This is a read-only copy of the MariaDB Knowledgebase generated on 2024-11-14. For the latest, interactive version please visit https://mariadb.com/kb/.

DISTINCT removal in aggregate functions

Basics

One can use DISTINCT keyword to de-duplicate the arguments of an aggregate function. For example:

SELECT COUNT(DISTINCT col1) FROM tbl1;

In order to compute this, MariaDB has to collect the values of col1 and remove the duplicates. This may be computationally expensive.

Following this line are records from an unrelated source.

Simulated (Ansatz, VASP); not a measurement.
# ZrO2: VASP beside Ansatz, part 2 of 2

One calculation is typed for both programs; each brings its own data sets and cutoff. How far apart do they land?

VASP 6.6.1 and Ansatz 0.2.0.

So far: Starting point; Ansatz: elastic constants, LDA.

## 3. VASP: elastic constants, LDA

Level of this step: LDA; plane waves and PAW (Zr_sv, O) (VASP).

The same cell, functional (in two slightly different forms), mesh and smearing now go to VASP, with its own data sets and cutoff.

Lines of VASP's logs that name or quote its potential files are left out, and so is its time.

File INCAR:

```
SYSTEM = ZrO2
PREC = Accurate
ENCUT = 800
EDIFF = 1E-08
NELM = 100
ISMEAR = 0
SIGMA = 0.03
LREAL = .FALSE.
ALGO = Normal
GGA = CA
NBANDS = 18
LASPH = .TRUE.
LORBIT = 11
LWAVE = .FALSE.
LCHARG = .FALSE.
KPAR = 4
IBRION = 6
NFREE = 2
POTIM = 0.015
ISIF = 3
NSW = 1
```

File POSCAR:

After the fix for MDEV-30660 (available from MariaDB 10.5.25, MariaDB 10.6.18, MariaDB 10.11.8, MariaDB 11.0.6, MariaDB 11.1.5, MariaDB 11.2.4, MariaDB 11.4.2), the optimizer can detect certain cases when argument of aggregate function will not have duplicates and so de-duplication can be skipped.

When one can skip de-duplication

A basic example: if we're doing a select from one table, then the values of primary_key are already distinct:

SELECT aggregate_func(DISTINCT tbl.primary_key, ...) FROM tbl;

If the SELECT has other constant tables, that's also ok, as they will not create duplicates.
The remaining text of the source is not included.